The great Mickey Vernon, one of the most stylish first basemen in the history of baseball, died this week. He was the best player on some terrible Washington Senators teams in the 1940s and '50s, and his obituary appears in the Post today (Friday, Sept. 26).

As I mentioned in the obituary, Vernon led the American League in hitting two times -- besting Ted Williams and Joe DiMaggio, among others, in 1946. He came out of nowhere that season to record a batting average of .353 after never having hit higher than .299 before. In 1953, he hit .337 for the Nationals-- the team's official name in those
years, even though everyone called them the Senators -- to beat the Cleveland Indians' Al Rosen by a single point for the batting title.
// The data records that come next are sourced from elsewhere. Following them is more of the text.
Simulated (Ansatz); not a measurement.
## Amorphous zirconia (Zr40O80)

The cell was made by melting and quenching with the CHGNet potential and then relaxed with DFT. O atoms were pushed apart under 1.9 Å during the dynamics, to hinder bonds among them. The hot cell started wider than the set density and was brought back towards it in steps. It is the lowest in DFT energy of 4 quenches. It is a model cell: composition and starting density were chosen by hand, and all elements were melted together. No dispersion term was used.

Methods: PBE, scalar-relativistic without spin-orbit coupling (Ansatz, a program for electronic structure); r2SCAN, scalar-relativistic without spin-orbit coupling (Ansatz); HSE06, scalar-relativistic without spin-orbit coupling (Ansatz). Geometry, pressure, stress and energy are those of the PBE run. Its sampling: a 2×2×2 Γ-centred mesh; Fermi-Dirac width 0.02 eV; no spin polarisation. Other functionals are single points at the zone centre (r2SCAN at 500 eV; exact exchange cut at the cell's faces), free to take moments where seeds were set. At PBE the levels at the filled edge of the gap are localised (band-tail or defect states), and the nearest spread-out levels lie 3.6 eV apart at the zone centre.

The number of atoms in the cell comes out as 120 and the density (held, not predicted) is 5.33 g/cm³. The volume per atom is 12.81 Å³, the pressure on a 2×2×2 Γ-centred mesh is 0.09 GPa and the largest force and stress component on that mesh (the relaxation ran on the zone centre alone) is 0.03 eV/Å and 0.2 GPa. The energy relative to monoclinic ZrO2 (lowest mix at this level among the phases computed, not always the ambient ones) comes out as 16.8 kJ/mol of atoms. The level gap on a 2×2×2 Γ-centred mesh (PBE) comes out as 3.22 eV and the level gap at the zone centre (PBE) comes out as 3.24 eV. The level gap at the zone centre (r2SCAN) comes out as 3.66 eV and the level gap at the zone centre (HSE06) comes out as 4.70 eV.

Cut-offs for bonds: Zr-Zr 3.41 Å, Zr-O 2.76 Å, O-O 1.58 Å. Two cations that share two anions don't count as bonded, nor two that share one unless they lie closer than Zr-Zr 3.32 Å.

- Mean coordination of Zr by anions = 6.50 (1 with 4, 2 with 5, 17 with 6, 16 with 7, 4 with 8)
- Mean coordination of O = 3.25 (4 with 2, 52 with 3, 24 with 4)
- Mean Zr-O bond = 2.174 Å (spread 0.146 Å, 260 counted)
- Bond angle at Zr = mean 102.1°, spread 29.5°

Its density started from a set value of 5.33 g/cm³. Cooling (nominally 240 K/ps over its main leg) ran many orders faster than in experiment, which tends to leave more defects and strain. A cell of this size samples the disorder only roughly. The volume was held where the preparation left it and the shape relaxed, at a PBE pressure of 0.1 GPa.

Vernon wasn't much of a power hitter and never hit more than 20 home runs in a season, but Griffith Stadium, where the Nats played their home games, was the most spacious park in the American League -- especially to right field, where a lefthanded hitter's home runs typically go. In fact, only 55 of Vernon's 172 career home runs were hit in Washington. He hit 31 in Yankee Stadium, which will forever rank as the second highest total of any visiting player ever. (First place, surprisingly, goes to another ex-Senator, Goose Goslin, a hitting star of the 1920s. Third and fourth place belong to Ted Williams and Manny Ramirez.)

Mickey Vernon was the same age as Ted Williams -- pictured in today's obit with Vernon and Dom DiMaggio -- and had a career of exactly the same length. Both began their careers in 1939 and retired in 1960, playing in four separate decades. They were teammates in 1956 and 1957, when Vernon hit cleanup for the Red Sox, right behind Williams.

Vernon had one of the most inconsistent careers in baseball history, which has hampered his chances of being elected to the Hall of Fame. After his .353 season in 1946, he trailed off to dismal averages of .265 and .242 the next two years. Before winning the batting title in 1953, he batted a mediocre .251. He could never really explain his up-and-down career, saying he hit the ball just as hard when he recorded low batting averages. But after he retired at age 42, it was learned that he had chronic back problems that sometimes affected his play.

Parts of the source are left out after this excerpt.